ZFS L2ARC sizing and memory requirements

gkovacs

Well-Known Member
Dec 22, 2008
509
48
48
Budapest, Hungary
We are planning our Proxmox VE 4 cluster, and decided on ZFS (provided that snapshot backups will work for both KVM and LXC guests). We plan to use small nodes (4C/8T CPU, 32 GB RAM, 5-8 disk RAIDZ2 in the 3-6 TB usable range). We will employ one SSD drive per node as ZIL and L2ARC (if using 2, ZIL will be mirrored, L2ARC striped), and need to decide on how big SSDs to buy. We were planning to buy 512GB SSDs (using 16GB for ZIL, rest for L2ARC), but it looks like from people on the web that with only 32GB memory, we might be better off with much smaller L2ARC partitions.

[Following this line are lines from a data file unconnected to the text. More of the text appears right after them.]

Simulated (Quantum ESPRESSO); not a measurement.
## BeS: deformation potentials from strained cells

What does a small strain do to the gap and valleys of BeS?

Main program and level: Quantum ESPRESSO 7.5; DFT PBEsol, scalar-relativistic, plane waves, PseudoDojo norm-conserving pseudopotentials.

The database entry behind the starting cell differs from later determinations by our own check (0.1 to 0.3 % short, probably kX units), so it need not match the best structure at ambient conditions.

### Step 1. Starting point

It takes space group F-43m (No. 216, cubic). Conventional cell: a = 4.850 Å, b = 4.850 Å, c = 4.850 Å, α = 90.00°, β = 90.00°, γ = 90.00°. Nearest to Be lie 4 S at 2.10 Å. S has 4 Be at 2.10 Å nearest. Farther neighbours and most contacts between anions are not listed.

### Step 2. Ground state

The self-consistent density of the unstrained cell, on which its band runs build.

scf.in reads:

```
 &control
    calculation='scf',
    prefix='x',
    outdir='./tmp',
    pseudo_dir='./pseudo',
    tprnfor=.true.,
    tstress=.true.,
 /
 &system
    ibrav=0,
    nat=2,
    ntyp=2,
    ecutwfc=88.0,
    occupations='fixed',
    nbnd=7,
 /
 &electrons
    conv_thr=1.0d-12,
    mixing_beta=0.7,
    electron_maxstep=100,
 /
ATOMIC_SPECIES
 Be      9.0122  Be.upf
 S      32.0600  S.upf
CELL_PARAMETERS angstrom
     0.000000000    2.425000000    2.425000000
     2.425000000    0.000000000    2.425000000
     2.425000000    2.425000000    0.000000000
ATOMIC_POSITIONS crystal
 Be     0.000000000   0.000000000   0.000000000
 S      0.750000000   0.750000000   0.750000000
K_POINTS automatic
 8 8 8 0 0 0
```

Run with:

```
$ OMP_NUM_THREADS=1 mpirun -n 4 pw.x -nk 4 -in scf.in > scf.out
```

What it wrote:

According to this ZFS on Linux issue, one guy with 4GB of ARC space has problems managing a 125GB L2ARC.
https://github.com/zfsonlinux/zfs/issues/1420

There is of course many info on the web, advice for ARC/L2ARC ratio ranges from 1:5 to 1:40, and I know there is no hard rule, it depends on your block size and use case.

So I am looking for some practical advice from people running ZFS with L2ARC on SSD:

- are you running KVM only or containers as well
- are you using zvols or zpools, if zvol what filesystem
- how big are your arrays
- what is your block size
- how big is your ARC (is it fixed size or dynamic)
- how big is your L2ARC SSD cache
- what are your arcstats and l2 header stats
 
Last edited:

mir

Famous Member
Apr 14, 2012
3,559
122
83
Copenhagen, Denmark
Also:
Should an SSD disk be underprovisioned given the fact that ZFS lack trim support. Some say under provisioning was for historical reasons and that modern SSD's are delivered underprovisioned by manufacturers.
 

vkhera

Member
Feb 24, 2015
192
13
18
Maryland, USA
Take the money you want to spend on an L2ARC and spend it on RAM instead. The ZIL will only do you good if your writes are synchronous. I don't know if the KVM disks are written in sync mode. I'd likely spend that money on RAM also.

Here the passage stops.